A Prince William County judge scheduled the first capital murder trial of sniper suspect John Allen Muhammad for October and ruled yesterday that the trial won't be publicly televised because a nationwide broadcast could infringe on Muhammad's rights.

Circuit Court Judge LeRoy F. Millette Jr. said Muhammad's trial would start Oct. 14, a year after the Washington area was terrorized by 13 shootings and the anniversary of one of them -- the slaying of FBI analyst Linda Franklin outside a Home Depot in Fairfax County.

Muhammad, 41, will be tried in Prince William in the Oct. 9 killing of Dean Harold Meyers, who was shot once in the head as he pumped gas at a Sunoco station north of Manassas. Muhammad and John Lee Malvo, 17, are charged or suspected in 13 shootings in the Washington area -- 10 of them fatal -- and eight other attacks across the country.

Malvo's first trial will be in Fairfax County, where he is charged with killing Franklin. A date for that capital murder trial has not been set.

Yesterday's hearing in Prince William focused largely on arguments over whether Muhammad's trial should be televised. Networks including ABC, CBS, CNN, NBC and Fox joined several local affiliates in asking permission for two cameras to monitor the court proceedings. The news organizations would share the cameras.

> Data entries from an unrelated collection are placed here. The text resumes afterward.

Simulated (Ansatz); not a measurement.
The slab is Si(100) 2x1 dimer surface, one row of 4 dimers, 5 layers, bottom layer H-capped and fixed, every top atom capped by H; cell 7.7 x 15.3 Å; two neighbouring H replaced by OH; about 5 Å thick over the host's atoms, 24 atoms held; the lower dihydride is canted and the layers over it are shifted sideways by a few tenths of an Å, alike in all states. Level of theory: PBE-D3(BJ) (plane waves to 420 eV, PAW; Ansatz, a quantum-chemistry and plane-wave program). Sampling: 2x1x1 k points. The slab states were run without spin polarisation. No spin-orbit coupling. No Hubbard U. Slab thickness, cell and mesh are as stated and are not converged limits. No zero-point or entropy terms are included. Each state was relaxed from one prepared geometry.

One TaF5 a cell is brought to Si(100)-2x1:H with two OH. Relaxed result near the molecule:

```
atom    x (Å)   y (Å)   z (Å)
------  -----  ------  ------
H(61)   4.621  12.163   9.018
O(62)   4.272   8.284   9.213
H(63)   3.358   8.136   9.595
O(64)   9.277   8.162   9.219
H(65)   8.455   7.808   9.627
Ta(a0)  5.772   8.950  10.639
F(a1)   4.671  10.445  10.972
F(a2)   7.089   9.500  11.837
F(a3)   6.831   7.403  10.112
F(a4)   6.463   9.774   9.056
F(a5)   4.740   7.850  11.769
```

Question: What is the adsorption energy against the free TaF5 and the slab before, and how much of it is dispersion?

Muhammad's defense team and Prince William prosecutors opposed the request, arguing that broadcasting the trial could affect how people behave in the courtroom and could seriously damage Muhammad's chances of getting a fair trial later in other jurisdictions.

Prince William Commonwealth's Attorney Paul B. Ebert said he learned a lesson during the televised trial of Lorena Bobbitt nine years ago. Some witnesses "ham it up" in the presence of cameras, he said, and others are too frightened to testify.

Ebert said real-time coverage of the Muhammad trial would be watched across the country, and potential jurors would hear details about cases against both suspects.

"It might not affect this proceeding, but there's no way that people in Alabama and Louisiana won't look at it," Ebert said. "It doesn't add anything to this proceeding. If anything, it takes away from it."

Peter D. Greenspun, one of Muhammad's attorneys, mentioned the O.J. Simpson trial in arguing that TV could influence courtroom behavior: "It would create an actual prejudice in this and all future prosecutions."

Barbara VanGelder, a Washington attorney for the networks, argued that there is tremendous public interest in the case and that the public is entitled to witness the trial directly through television. She dismissed as speculative the concerns of prosecutors and defense attorneys that broadcasts would influence the trial or potential jurors in later trials.

"This is not a celebrity matter. This is not a salacious matter," VanGelder argued. "It affects the greater Washington metropolitan area. We are . . . the victims."

In ruling against TV cameras, Millette said that he did not want to impede the public's ability to follow the case but that "Mr. Muhammad's rights are paramount." He said it was more than mere speculation that participants in the trial would be affected "by having their every word broadcast and seen by many people across the country."

Millette left open the possibility of using closed-circuit TV for victims' families, journalists and perhaps others. He also gave a preliminary ruling that still photography would be allowed at the trial, which he scheduled to last eight weeks. Prosecutors and Muhammad's attorneys said they don't think it will take that long.

Muhammad wore an orange jail jumpsuit and laceless sneakers. His ankles were shackled. For most of the hearing, he sat upright, staring forward, his elbows resting on the table and his fingers entwined in front of his mouth. At times, he conferred with his attorneys in whispers, and he stood to answer the judge's questions with, "Yes, sir."

Greenspun suggested the Oct. 14 trial date after Muhammad waived his constitutional right to a speedy trial. He said in an interview that the date would give both sides enough time to fully prepare a very complex case.

He also said he hopes to find an impartial jury in Prince William, rather than seek to move the trial.

Greenspun said, "The jurors selected from Prince William County will be those who know that they will be able to uphold the Constitution and decide this case solely on the evidence presented at trial, assuring that Mr. Muhammad receives a fair trial and the same due process to which every person in this community is entitled."

Assistant Commonwealth's Attorney James A. Willett, a member of the team prosecuting Muhammad in Prince William, said, "It's our hope that with the passage of time, the emotions will have less of an impact than they do now. What will be of importance is whether potential jurors can put aside what they've heard about the case."

Sniper suspect John Allen Muhammad confers with attorney Peter D. Greenspun during an appearance in Prince William County Circuit Court.